One day after reports that consumers powered the economy to a late-summer surge came a note of caution that they could run low on spending power.
The 1 percent drop in disposable income reported for September and the 0.3 percent dip in spending could be the signs that the recovery can no longer depend on consumers.
The tide of tax rebates and refinancing for low-rate mortgages helped pace the economy to third-quarter growth of 7.2 percent, the government said Thursday. But the tide has turned and apparently eroded consumer spending, which accounts for two-thirds of the economy.
"The September numbers are really troubling," said economist and forecaster Michael Donihue of Colby College in Maine.
Economic growth --- as measured by gross domestic product --- last quarter reached its fastest pace in 19 years. That news fed hopes that the torpid recovery had finally been sparked into high gear.
The broader numbers Friday seemed encouraging: American incomes in September were 3.2 percent higher than a year earlier, and they grew 0.3 percent during the month.

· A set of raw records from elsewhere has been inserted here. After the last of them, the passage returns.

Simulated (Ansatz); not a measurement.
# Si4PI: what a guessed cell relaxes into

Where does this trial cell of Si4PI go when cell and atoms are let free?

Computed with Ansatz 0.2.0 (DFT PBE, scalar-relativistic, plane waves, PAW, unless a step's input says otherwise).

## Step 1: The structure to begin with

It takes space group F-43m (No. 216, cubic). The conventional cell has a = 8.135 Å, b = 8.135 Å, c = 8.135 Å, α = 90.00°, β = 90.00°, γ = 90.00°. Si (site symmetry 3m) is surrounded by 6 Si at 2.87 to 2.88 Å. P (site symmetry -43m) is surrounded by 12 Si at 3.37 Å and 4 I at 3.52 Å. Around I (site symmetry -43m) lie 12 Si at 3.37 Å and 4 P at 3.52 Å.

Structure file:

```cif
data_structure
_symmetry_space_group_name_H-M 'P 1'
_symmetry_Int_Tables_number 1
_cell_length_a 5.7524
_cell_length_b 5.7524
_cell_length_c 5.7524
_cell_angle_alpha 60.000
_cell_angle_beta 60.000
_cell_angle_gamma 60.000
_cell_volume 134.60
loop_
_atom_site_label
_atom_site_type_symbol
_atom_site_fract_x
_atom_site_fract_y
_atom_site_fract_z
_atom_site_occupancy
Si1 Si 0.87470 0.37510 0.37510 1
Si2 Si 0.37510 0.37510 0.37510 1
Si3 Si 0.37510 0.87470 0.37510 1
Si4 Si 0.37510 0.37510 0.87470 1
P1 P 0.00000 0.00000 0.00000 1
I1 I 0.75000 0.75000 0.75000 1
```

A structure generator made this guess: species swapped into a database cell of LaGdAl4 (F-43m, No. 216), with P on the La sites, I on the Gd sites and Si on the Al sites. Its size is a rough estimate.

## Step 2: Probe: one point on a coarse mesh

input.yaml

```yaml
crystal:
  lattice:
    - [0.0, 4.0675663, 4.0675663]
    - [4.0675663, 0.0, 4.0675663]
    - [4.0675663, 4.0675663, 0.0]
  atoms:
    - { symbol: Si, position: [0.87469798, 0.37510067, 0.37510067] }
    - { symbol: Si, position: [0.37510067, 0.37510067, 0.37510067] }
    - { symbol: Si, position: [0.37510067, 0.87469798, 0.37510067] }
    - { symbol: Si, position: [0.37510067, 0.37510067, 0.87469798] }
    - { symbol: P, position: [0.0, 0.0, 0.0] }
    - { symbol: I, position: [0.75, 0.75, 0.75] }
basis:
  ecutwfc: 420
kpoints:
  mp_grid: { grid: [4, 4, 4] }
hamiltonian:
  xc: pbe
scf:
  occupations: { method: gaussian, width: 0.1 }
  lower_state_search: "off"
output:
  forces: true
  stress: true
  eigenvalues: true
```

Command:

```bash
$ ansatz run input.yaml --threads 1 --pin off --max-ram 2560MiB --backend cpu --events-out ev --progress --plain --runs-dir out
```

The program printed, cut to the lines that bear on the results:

Buoyed by a rising stock market and generally good economic news, consumer confidence in October ticked up from September, according to the University of Michigan survey released Friday.
But long-term, consumer confidence depends on a robust job market --- and the apparently stunning expansion of the third quarter has not yet translated to job growth, Donihue said.
"It will be very interesting to know what happened in October to jobs --- whether there was a lagged hiring from the third quarter."
Friday's report was the first cautionary sign that spending decelerated just as it did after the tax rebate checks of 2001 had been cashed. That parallel is worrisome: The economy then managed a burst of speed, only to drift back toward neutral as job losses continued.
To break the cycle, companies must hire. And while many see improved sales, companies hold back on hiring because they are awash in uncertainty, said economist Campbell Harvey of Duke University's Fuqua School of Business.
Yet after seeing previous false starts, their hope is outweighed by international tensions, the approaching U.S. elections, and the large trade and budget deficits, he said.
"They fear the downside more than they perceive gain from the upside," said Harvey. "What could change that is a sustained period of stability. And that is what we want --- sustainability."
Growth in the current quarter will be less than half the last quarter's 7.2 percent pace, Harvey said. "It is just not going to make much of a dent in the job situation."
Optimists hope that the rush of spending last quarter has sparked continued growth that will mean substantial hiring during the next few months, but it's not visible yet.
September saw job growth of 57,000, breaking a seven-month skein of losses, and Goldman Sachs economist Andrew Tilton on Friday predicted the economy will add just 75,000 jobs in October. That is still only about half what is needed to cut the unemployment rate, economists say.
But it may be that September was just a lull between the late-summer spending and the holiday retail binge. Companies reported extremely low inventories --- which could mean lots of hiring as they meet orders over the next few months.
And some say hiring has begun.
For instance, the interest in hiring out-of-work professionals is picking up, said Sarah Douthitt of Right Management Consultants in Atlanta, a placement and counseling company.
"The amount of job leads I am getting from recruiters who are in urgent mode --- this is a lot more volume than I'm used to," Douthitt said. "I have been in this job since the economy tanked in 2001. I have never seen it like this."